Devotion to God is an addiction

 

that lasts all the time.

—Maharaj-ji

 

But the Beloved is not a person in the usual sense, and the form is just a costume for the play, the lila. Ultimately, this form is the one that takes you beyond form. What the Beloved, your guru, reveals to you is your own soul. Even so you may choose, like Hanuman, to remain in a kind of duality to serve and remain immersed in the ocean of devotion.

The devotional path isn’t necessarily a straight line to enlightenment. There’s a lot of back and forth, negotiation if you will, between the ego and the soul. You look around at all the aspects of suffering, and you watch your heart close in judgment. Then you practice opening it again and loving this too, as a manifestation of the Beloved, another way the Beloved is taking form. Again your love grows vast. In bhakti, as you contemplate, emulate, and take on the qualities of the Beloved, your heart keeps expanding until you see the whole universe as the Beloved, even the suffering.

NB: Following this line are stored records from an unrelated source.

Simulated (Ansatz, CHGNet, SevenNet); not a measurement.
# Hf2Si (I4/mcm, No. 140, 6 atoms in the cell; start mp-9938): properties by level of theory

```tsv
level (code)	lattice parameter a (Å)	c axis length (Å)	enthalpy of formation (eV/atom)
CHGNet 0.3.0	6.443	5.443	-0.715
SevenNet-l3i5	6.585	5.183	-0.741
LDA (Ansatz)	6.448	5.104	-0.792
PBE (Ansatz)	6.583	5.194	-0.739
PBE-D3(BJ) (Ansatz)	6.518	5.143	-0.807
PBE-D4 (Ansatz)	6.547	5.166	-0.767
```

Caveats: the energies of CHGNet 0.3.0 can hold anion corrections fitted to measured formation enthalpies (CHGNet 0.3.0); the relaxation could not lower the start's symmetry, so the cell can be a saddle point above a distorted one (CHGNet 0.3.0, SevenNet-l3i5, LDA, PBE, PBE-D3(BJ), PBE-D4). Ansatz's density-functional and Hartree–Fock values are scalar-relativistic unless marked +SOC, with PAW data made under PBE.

As I have explored my own and others’ journeys toward love, I’ve encountered different kinds of

 

happiness. There’s pleasure, there’s happiness, and then there’s joy. Addiction, even in the broad sense of just always wanting more of something, gives only pleasure. Pleasure is very earthbound when you’re getting it from sensual interaction, and it always has its opposite; also, the need for satisfaction is never ending. Happiness is emotional, and emotions come and go. It may play into the complex of other emotional stuff that we all carry. But there is also spiritual happiness, which gets very close to joy.

As it becomes less personal, spiritual happiness becomes joy. Joy is being part of the One. It’s spiritual, the joy-full universe, like trees are joyful. It’s bliss, or ananda. It’s all those things. The difference is that it comes from the soul.

 

Surrender

When I was first with Maharaj-ji, I experienced such bliss and love that all I wanted to do was just be around him and rub his feet. As time went on that love kept growing, but it became different, until I started to feel just as fulfilled being at a distance

 

from him. I began to realize his love was not directed just at me.

It kept growing deeper and deeper until I really didn’t care whether I was with his form. I stopped relating to him as “that man in India” and began to relate to the essence of guru. The dynamic kept changing as I understood more, as my heart continued opening and my surrender increased. He started to enter into me; his presence was with me wherever I was, until I realized there was nowhere I could go that he wasn’t.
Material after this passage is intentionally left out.